Nothing Molyneux has ever said has had any impact on anything.
Guys a twat, and will always be a twat.
So because indies are flying high at the moment, there will be none left in the future? This isn't a phase, it's just collective dissatisfaction with current AAA developers so more focus is aimed at indies. It's paving the road for the future, not setting it up too fail.
[QUOTE=Funktastic Dog;44351701]Nothing Molyneux has ever said has had any impact on anything.
Guys a twat, and will always be a twat.[/QUOTE]
I think he's right. Personally I haven't bought into this indie fad at all.
Oh, basically indie programmers are gonna become professional programmers working for a company? Who would've expected that? Everyone who has just a bit of knowledge how this business works, that's who. And indie games will always be popular because people care more about what the game is than how many people were involved in making it.

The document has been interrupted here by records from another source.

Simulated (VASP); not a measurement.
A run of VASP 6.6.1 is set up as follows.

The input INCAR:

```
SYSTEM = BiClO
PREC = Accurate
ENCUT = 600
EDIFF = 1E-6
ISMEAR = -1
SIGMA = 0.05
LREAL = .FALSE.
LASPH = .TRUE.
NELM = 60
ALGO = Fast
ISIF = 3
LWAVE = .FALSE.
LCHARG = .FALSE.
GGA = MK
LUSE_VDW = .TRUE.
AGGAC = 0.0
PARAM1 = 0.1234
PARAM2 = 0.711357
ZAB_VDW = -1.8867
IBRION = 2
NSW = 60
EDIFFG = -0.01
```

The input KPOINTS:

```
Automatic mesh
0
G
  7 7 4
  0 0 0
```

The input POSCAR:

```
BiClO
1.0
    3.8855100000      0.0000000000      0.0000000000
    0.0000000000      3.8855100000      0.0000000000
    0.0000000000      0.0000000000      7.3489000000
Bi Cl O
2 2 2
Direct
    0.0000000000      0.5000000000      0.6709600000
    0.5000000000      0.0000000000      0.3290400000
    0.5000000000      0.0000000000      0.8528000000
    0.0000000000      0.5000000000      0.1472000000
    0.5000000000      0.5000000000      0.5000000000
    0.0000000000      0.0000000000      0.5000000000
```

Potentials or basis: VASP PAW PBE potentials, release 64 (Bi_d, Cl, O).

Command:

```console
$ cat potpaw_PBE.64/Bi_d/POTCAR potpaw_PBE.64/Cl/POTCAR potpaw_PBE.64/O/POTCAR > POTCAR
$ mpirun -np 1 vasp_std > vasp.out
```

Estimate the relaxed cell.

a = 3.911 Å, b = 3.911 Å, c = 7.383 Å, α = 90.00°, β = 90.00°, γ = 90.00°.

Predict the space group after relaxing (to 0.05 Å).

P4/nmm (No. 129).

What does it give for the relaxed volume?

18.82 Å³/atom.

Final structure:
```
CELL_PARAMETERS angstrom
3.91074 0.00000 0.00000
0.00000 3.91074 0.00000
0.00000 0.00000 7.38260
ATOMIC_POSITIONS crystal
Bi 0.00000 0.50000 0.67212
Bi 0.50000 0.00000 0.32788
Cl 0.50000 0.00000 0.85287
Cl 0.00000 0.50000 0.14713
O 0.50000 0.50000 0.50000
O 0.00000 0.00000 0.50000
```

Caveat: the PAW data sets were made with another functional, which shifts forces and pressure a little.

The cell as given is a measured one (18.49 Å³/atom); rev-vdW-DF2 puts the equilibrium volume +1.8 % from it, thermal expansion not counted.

[QUOTE]"But what those indie companies don't realise is that they'll then have to have board meetings, and in those meetings they'll be told, 'no, you shouldn't do that - look at this game that's making money'."[/QUOTE]
So that's why he never delivers, huh.
People will eventually realize that most indie games are terrible, and publishers will be more open to indie titles that they believe would turn a profit. Them accepting more indie titles would bring more indie developers to them, and in the long run they'd make a large profit compared to if they only published a few big profit titles.
This, of course, comes after people begin to slow down on indie title purchases. The current retro styled fad will not last much longer, and just making your sidescroller/platformer "retro" doesn't make it sell anymore. Really, it's scummy indie developers ruining the trust that people had in the indie scene that'l be the death of it.
Those horrid indie games that caught the public eye and got a large enough of a hype train going to achieve things like being greenlit are also going to drag down the indie scene.
so long as people can still freely distribute things across the internet indie games will never go away
Some of you guys are really generalizing what an indie game is. Are you saying a title like Mount & Blade which basically sparked the melee combat genre anew is a bad indie title? They aren't indie anymore, sure. But it started with a guy and his wife.
Is Natural Selection 2 a game of low standard, the Red Orchestra series, Killing Floor, I can keep going?
It is as if some people think that an indie game is always equal to something like Fez which has a pretentious asshole developer and a bland platformer trying to sell by saying "Hey, remember old platformers?!".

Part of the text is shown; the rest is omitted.